At first glance, it could be easy to mistake the emerging trend for elongated, streamlined shoes for a simplification of design. But this refined look belies the complexity of construction. By way of example, “wholecut” shoes, which use a single piece of leather – forgoing seams and with little or no embellishment – have a simple elegance, but the journey to achieve this requires huge skill and craftsmanship.
This season, John Lobb’s Paris atelier launches the Artisan Bespoke wholecut collection. “One of our bespoke clients challenged us to create a shoe that fits like a glove,” says artistic director Paula Gerbase. “It resulted in shoes that are a true celebration of our atelier’s skill.” The development process took over two years and involved stretching the calfskin over the last and fastening with 22 tension points, to avoid the use of seams. Construction for each pair of crocodile, velvet suede or velvet calfskin shoes (from £7,600) takes over 80 hours. A model with six ribbon eyelets and piped edges is particularly elegant, as is a slip-on with a gently rounding toe and slightly elevated heel, and a monkstrap style with its strap emerging from a central opening. “The lack of embellishment highlights the seamless construction,” says Gerbase.

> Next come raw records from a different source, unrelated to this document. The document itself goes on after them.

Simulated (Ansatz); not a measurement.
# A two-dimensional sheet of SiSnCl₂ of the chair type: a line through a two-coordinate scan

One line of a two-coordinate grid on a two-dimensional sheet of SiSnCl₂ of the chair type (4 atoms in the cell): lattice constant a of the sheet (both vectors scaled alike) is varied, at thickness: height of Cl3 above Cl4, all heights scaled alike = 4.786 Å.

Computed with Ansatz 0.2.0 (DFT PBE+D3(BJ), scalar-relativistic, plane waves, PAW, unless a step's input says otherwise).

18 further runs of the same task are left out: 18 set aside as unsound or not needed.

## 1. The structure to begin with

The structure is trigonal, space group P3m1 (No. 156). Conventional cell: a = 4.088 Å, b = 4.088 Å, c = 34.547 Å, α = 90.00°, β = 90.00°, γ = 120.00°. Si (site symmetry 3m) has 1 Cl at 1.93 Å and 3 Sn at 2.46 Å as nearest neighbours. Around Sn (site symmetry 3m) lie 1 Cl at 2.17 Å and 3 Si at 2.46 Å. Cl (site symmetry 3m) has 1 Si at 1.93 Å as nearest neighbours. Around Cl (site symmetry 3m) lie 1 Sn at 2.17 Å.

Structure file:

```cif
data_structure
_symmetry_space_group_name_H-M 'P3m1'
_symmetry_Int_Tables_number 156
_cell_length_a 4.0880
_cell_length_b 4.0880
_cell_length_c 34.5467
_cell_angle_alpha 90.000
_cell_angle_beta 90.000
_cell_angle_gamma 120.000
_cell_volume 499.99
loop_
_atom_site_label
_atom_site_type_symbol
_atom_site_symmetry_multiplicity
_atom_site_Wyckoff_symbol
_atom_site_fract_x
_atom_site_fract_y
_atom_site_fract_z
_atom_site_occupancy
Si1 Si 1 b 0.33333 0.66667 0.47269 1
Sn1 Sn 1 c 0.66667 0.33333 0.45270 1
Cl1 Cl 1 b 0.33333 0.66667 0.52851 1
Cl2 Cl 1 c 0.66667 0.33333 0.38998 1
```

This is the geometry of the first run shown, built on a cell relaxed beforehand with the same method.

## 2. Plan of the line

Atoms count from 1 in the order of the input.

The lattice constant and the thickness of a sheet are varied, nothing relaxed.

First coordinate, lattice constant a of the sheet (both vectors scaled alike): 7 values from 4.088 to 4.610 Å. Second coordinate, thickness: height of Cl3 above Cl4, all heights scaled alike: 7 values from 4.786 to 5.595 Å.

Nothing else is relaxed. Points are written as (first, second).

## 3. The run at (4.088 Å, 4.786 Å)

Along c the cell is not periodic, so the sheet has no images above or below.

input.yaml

Also from Paris are Aubercy’s wholecut styles that CEO Xavier Aubercy believes are part of a wider movement: “We French are imposing a style that’s longer than the English forms and less pointed than the Italian ones,” he says. This new French streamlined style is expressed in both traditionally refined designs such as the Black Front five eyelet style (from €1,550) or “something a little more creative”, says Aubercy, referencing Crazy Lace (€1,550) and Ellipse (€1,550), designs with zigzag lace eyelets. Either way, the seamless presentation pares things right back.
Less is also more at Berluti, where the new Eclair range uses a debut last to create a sharp, slender (dare I say sexy?) shape. Styles may not be wholecut, but they employ hidden welt stitching to reduce surface detail and have extra-flexible Goodyear soles. The house’s classic Alessandro three-eyelet Oxford lace-up (£1,530) that dips down toward the toe is especially chic, while the take on a Chelsea boot, the Caractère (£1,630), is very cool in suede and leather (leather best shows the Venezia finish, a patina created by Olga Berluti).
“Minimal detail shows off the quality [of construction and material] better,” says Tony Gaziano of Gaziano & Girling, which has featured streamlined styles for a number of seasons, including some with hidden seams. “Design then becomes focused on shape.” Over 60 per cent of the brand’s bespoke orders embrace this refined aesthetic. The Deco last has an elegant spearhead taper, and can be seen on the Cooper lace-up (£1,840) and Dempsey slip-on (£1,690). “With city shoes, discrete detailing and long silhouettes put the emphasis on surface finish,” adds Gaziano, having recently expanded the range of colours, textures and patinas. A perfect example is the low-rise Fairbanks Chelsea boot (£1,710) in rioja with tiny punched-toe detailing.
Elsewhere, patina maestro Santoni has taken the six-hole wholecut Carter ankle boot (€1,100) and hand-coloured it to a very dark (almost black) bottle green – a stunning hue offset by the sublimely understated seam and embellishment-free silhouette. This colour/detail balance is echoed in the textured wholecut blue calfskin Colin lace-up (€870), which is balanced with a rugged rubber sole. Corthay, meanwhile, takes colour inspiration from India’s Pondicherry for its ultra-pared-back Bella boot (£1,480) – the graduated tone evoking old wood, fading from dark brown to golden yellow. At Edward Green, new ready-to-wear wholecuts such as the Newbury (£990), a new style built on the 915 almond-toed last, come in alluring hues including the smoky burgundy colour nightshade. And at Moreschi, narrowed, elongated wholecut Oxfords (£580) adorned with a single row of saddle stitches leaves the meticulous hand-dyed leather to sing.
A final facet of this pared-back style is a breed of shoes with faux details. Witness Edward Green’s new faux-laced, side-gusseted Selwyn slip-ons (£990) in dark oak, nightshade and black calf, and the Ewhurst (£990) – another side-gusseted slip-on. George Cleverley’s new style, the Churchill 2 (£1,100), also features imitation lacing and an elasticated side. It was originally created for Sylvester Stallone, who ordered it in 10 colours, and this ready-to-wear version has now become part of the collection.